Uncovering a fatal mystery: Why didn’t airbags deploy?
NHTSA officials are disputing the newspaper’s findings.
MCCLATCHY NEWSPAPERS
KANSAS CITY, Mo. — Brooke Katz died three months pregnant.
A hit-and-run motorist slammed into the front of the 2005 Dodge Caravan she was driving, spinning it 180 degrees.
“It’s one that sticks with me,” Atlanta Police Officer Shane Keller said recently. The crash was so violent that rescuers needed the Jaws of Life to free Katz, 27, a Georgia wife and mother who had just buckled herself in to go to work.

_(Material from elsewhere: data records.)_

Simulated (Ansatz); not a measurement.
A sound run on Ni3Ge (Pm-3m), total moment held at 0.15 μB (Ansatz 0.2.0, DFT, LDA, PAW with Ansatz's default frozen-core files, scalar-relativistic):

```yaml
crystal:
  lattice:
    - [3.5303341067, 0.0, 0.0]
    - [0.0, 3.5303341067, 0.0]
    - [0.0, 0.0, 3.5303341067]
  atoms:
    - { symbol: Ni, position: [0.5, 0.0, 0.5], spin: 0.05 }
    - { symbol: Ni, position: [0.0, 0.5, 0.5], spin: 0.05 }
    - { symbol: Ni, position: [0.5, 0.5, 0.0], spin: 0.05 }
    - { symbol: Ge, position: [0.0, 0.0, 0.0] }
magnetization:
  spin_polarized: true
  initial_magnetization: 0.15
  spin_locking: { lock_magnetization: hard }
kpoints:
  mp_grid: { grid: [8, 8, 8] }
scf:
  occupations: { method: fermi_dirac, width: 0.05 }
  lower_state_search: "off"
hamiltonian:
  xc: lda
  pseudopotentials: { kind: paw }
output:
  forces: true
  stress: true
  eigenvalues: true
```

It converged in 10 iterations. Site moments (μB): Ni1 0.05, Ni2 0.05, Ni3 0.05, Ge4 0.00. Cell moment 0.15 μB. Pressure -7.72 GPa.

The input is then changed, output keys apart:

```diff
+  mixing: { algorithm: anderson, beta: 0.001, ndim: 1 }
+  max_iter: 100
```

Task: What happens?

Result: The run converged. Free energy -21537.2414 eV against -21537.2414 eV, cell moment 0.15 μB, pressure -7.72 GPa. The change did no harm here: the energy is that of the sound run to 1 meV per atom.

Then they saw something “curious,” as the officer put it. The Caravan’s airbags had not deployed.
It’s a fatal mystery repeated in hundreds of traffic accidents, an investigation by The Kansas City Star found: front airbags that did not inflate in deadly front-end crashes.
Analyzing a National Highway Traffic Safety Administration database of all traffic fatalities over a six-year period, the newspaper discovered that far more people had died from wrecks where airbags didn’t deploy than all of those who died from injuries caused by airbags that fired too easily or too forcefully.
A decade ago, deaths blamed on overly aggressive airbags triggered congressional action, which brought about the so-called “smart bags” of today. About 300 people have died from improper airbag deployments since 1990.
But The Star found those deaths are dwarfed by another body count just as disturbing. At least 1,400 drivers and front-seat passengers died from 2001 through 2006 in front-impact crashes involving vehicles whose airbags — smart or otherwise — never deployed.
“I have to say I’m shocked,” said Joan Claybrook, former chief of NHTSA and current president of the consumer advocacy group Public Citizen. “These airbags should deploy.”
To be sure, even when airbags work, people still die in serious accidents.
In the six-year span analyzed by The Star, head-on crashes killed roughly 14,000 drivers and front-seat passengers, even though their airbags deployed.
But in that same period, the federal government has estimated that airbags saved 15,000 lives.
Nobody knows how many more lives could have been saved if the airbags had deployed in the cases reviewed by The Star. And because of insufficient data gathered by NHTSA, speeds for many of those wrecks also are undetermined, raising questions as to whether those vehicles were going fast enough to activate the airbags.
For those reasons and others, current NHTSA officials disputed The Star’s findings and don’t consider uninflated airbags to be a significant problem.
“There is never an acceptable failure rate,” said agency spokesman Rae Tyson. However, he insisted that it is impossible to draw any conclusions about the lack of deployments based on the agency’s data.
In a written statement, NHTSA warned that “The Kansas City Star is doing a grave disservice to its readers, by implying — through an improper analysis of our own data — that airbags are not performing as intended. Nothing could be further from the truth.”
A spokesman for the auto industry, Charles Territo of the Alliance of Automobile Manufacturers, said that “no two accidents are alike” and that conclusions can’t be drawn from the analysis without knowing more about each accident.
However, another former NHTSA administrator disagreed, calling the database the “best in the world.”
“Yes, it’s flawed. But it is the best you’ve got,” said Ricardo Martinez, who led the agency during the Clinton administration.
He said the newspaper’s findings point NHTSA “to an area that warrants investigation to see if there is an opportunity to improve safety.”
In its database analysis, The Star eliminated thousands of fatalities in an attempt to produce as conservative a finding as possible.
Finally, the newspaper consulted with automotive safety researchers, statisticians and other experts — including former NHTSA officials — in formulating its methodology for the analysis. All found it acceptable. And the National Institute for Computer-Assisted Reporting in Columbia, Mo., examined the same database and confirmed The Star’s numbers.
Moreover, the NHTSA database reveals that the annual number of deaths in nondeployment crashes grew dramatically — about 50 percent — since 2001. In 2006 alone, the deaths rose by 14 percent from the previous year — despite a 2-percent drop in all traffic fatalities.
NHTSA declined to make top agency officials available for interviews.
Although its spokesman discounted The Star’s findings, he added that 1,400 deaths, if true, were not that alarming.
“If it’s a real number, it’s not a surprise to us,” Tyson said.